Solving Mandl & Shaw 2.5: Show U = e^(-i/h)δαPα

[jdstokes]

[SOLVED] Mandl and Shaw 2.5

The question is to show that the unitary transformation corresponding to spacetime translation $\delta_\alpha$ of a scalar field is $U = e^{-(\mathrm{i}/\hbar) \delta_\alpha P^\alpha }$ where $P^\alpha$ is the energy-momentum 4-vector of the field.

$\varphi (x) \mapsto \varphi'(x') = \varphi(x_\alpha - \delta_\alpha) = U\varphi(x)U^\dag$.

Essentially this boils down to showing that

$\varphi(x_\alpha-\delta_\alpha) = U \varphi(x_\alpha)U^\dag$.

I'm sure I need to use the identity

$[P^\alpha, U] = -\mathrm{i}\hbar\frac{\partial U}{\partial x_\alpha}$,

but I'm not sure how to contort it into a form that will give me what I want.

 

[George Jones]

I think the idea is to use

$$U \psi \left(x\right) = \left[ U , \psi \left(x\right) \right] + \psi \left(x\right) U$$

to write

$$U \psi \left(x\right) U^{\dagger} = \left[ U , \psi \left(x\right) \right] U^\dagger + \psi \left(x\right).$$

Then use

$$\left[P^a , \psi \left(x\right) \right] =-i \hbar \frac{\partial \psi}{\partial x^a} \left(x\right)$$

and the power series expansion of $U$ to work out

$$\left[ U , \psi \left(x\right) \right].$$

 

[jdstokes]

Interesting idea but I'm not sure if it can be made to work,

$[P^\alpha,\varphi] = -\mathrm{i}\hbar\partial^\alpha \varphi \implies [P^\alpha P^\beta,\varphi] = -\mathrm{i}\hbar(P^\alpha \partial^\beta\varphi + \partial^\alpha \varphi P^\beta)$.

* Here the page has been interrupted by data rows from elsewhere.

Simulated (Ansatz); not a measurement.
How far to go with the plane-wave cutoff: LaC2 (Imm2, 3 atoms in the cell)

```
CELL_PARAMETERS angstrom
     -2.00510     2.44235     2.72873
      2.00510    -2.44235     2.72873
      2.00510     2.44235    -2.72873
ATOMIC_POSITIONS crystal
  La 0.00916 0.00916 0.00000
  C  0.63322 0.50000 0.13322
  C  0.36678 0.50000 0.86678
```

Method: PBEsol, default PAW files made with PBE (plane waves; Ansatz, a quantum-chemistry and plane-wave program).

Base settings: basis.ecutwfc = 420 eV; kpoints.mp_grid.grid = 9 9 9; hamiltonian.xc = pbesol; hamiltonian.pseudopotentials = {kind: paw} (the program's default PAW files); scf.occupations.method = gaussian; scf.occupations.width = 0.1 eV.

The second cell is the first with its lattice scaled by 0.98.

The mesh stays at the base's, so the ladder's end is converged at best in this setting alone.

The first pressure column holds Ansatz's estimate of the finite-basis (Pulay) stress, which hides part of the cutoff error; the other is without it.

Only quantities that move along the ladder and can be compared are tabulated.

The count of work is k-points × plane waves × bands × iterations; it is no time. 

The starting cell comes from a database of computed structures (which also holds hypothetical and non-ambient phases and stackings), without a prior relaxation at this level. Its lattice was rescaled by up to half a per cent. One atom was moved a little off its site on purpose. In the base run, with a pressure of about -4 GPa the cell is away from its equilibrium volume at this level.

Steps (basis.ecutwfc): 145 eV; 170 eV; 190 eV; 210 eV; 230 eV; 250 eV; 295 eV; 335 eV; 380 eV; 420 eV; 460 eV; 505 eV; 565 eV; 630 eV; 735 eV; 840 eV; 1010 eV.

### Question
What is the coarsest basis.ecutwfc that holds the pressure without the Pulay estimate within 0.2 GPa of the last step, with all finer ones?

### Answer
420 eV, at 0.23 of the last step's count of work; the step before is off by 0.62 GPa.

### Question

Higher terms in the expansion of $e^{-\mathrm{i}\hbar \delta_\alpha P^\alpha}$ contain bigger and bigger versions of this.

 

[jdstokes]

Scrap that last post, the point is when the displacement is infinitesimal, higher order terms don't contribute. Finite displacements can be obtained by infinitely compounding the infinitesimal operator.

 

[George Jones]

Scrap that last post, the point is when the displacement is infinitesimal, higher order terms don't contribute. Finite displacements can be obtained by infinitely compounding the infinitesimal operator.

I think that by playing with commutators, the full Taylor series expansion of $\varphi(x_\alpha-\delta_\alpha)$, can be obtained, not just the first two terms of the Taylor series expansion.

In the middle, things probably get somewhat messy, though.